A little while after Gucci’s release, his girlfriend Keyshia Ka’oir Snapchatted a few videos of the two of them watching Game Of Thrones. They’re oddly charming — Gucci catching up on a cultural touchstone that he missed while he was away, realizing that he loves it, telling his girl that this motherfucking midget is funny as fuck. But then you remember: Gucci was only away for three years. Game Of Thrones had been on a few seasons before he got locked up. But maybe he never got around to watching it because he was too busy living it. Seven years ago, Gucci was the greatest, most productive, most restless star in rap. He cranked out mixtapes at a furious rate, and you could sit and watch the entire genre scrambling to catch up. His flows and hooks and beautifully silly one-adjective-only song titles (“Gorgeous,” “Awesome,” etc.) were all miles beyond what everyone else was doing. Stray Gucci phrases — “East Atlanta, cocking hammers, bandanas on car antennas / No, we do not talk to strangers / Just cut off these niggas’ fingers” — would bounce around in your head all day. But the flipside was that Gucci came off like a genuine lunatic, one who didn’t know how to cope with his own fame and money and influence. He went to jail constantly, often for violent offenses. He killed a guy, albeit in self-defense. He spent time in psychiatric institutions. To love him was to fear for him.

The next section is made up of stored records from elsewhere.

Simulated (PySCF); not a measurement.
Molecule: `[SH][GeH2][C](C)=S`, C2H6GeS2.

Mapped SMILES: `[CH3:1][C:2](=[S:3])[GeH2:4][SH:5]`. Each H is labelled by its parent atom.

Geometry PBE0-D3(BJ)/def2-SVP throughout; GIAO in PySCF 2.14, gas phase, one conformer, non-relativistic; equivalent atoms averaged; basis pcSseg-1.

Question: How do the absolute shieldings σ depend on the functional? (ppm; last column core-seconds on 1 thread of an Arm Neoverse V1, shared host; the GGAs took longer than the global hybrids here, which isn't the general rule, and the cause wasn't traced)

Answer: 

Drugs had a lot to do with it, of course. On record, Gucci spent years portraying himself as a tireless party-monster. These days, both in music and in interviews like this one with The New York Times, he speaks about himself, in explicit terms, as a retiring addict. He went through withdrawal in prison, and he came out a new man. At the moment, he’s back at home and under house arrest, confined to his Atlanta mansion except for trips out like his triumphant all-star homecoming show. He eats kale, and he smiles a lot. It’s the rare case where prison seemed like a restorative experience, not like another awful trial that breaks people who were already dangerously close to breaking. Gucci hasn’t turned into a beacon of positivity or anything. On Everybody Looking, the new album that he released on Friday, there’s plenty of talk about fucking and killing. There’s an entire (very good) song about how he might talk to you if you’re not rich but how he definitely won’t talk to you unless, at the very least, your friends are rich. But there’s an exultant, beatific vibe to the record. It’s the sound of someone who went through a personal hell and came out the other side grinning.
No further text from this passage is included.